There's no denying it. In any household with more than one child, kids seem to naturally compete for their mother's love and attention. And mothers swear they love every child equally.
But just maybe Mom does really love you best. Or is it just wishful thinking that you're her favorite?
"Mothers worry about that issue of 'Am I closer to one than I am to the other?' " says Cate Dooley, a psychologist with the Wellesley Centers for Women in Wellesley, Mass. "Mothers really need to let themselves off the hook. You're going to have different relationships with each child. It's OK."
With Mother's Day around the corner, new research is shedding some light on what happens when a parent — particularly the mother — gives more time or attention or privileges to one of the children. Past studies have found that less-favored siblings may suffer emotionally, with decreased self-esteem and behavioral problems in childhood, while adult children who were even slightly favored report higher well-being.
It could be a result of gender (favoring the same-sex or opposite-sex child), birth order (the oldest or the baby) or how easy or difficult a child's temperament may be, but a parent's differential treatment — real or perceived — has far-reaching effects, including fueling sibling rivalry, experts say. Such questions are particularly important for Baby Boomers; these unresolved feelings are playing out now in the care of aging parents. Experts agree the feeling that Mom always liked a sibling better can affect lifelong psychological well-being.
"Ask any family and they'll tell you who was the favorite one," says Jacqueline Plumez, a psychologist in Larchmont, N.Y. "People are very shaped by their family situations and how they were treated. You can be 80 years old and still hurt by it and the parent is long, long dead."
In her new book, "Mom Still Likes You Best," author Jane Isay of New York City says favoritism is a "recipe for the next generation to not like each other."
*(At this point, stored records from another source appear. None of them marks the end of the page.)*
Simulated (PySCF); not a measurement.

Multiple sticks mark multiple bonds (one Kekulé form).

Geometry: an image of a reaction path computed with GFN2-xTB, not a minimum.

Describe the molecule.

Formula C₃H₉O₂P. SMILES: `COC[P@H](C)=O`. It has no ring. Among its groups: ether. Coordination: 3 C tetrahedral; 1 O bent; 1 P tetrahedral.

Author Laurel Kennedy's new book, "The Daughter Trap," devotes a chapter to sibling problems related to caregiving for aging parents. Kennedy, founder of a Chicago consulting firm for Baby Boomers called Age Lessons, interviewed 216 women and found that even though none of her questions asked directly about a parent favoring one child over another, about two-thirds of the women said there was a favored child, and most said it was "mother-focused."
"Out of the blue they'd say, 'She always liked my brother better, and he got to go to summer camp in 1968 and I didn't,'" Kennedy says.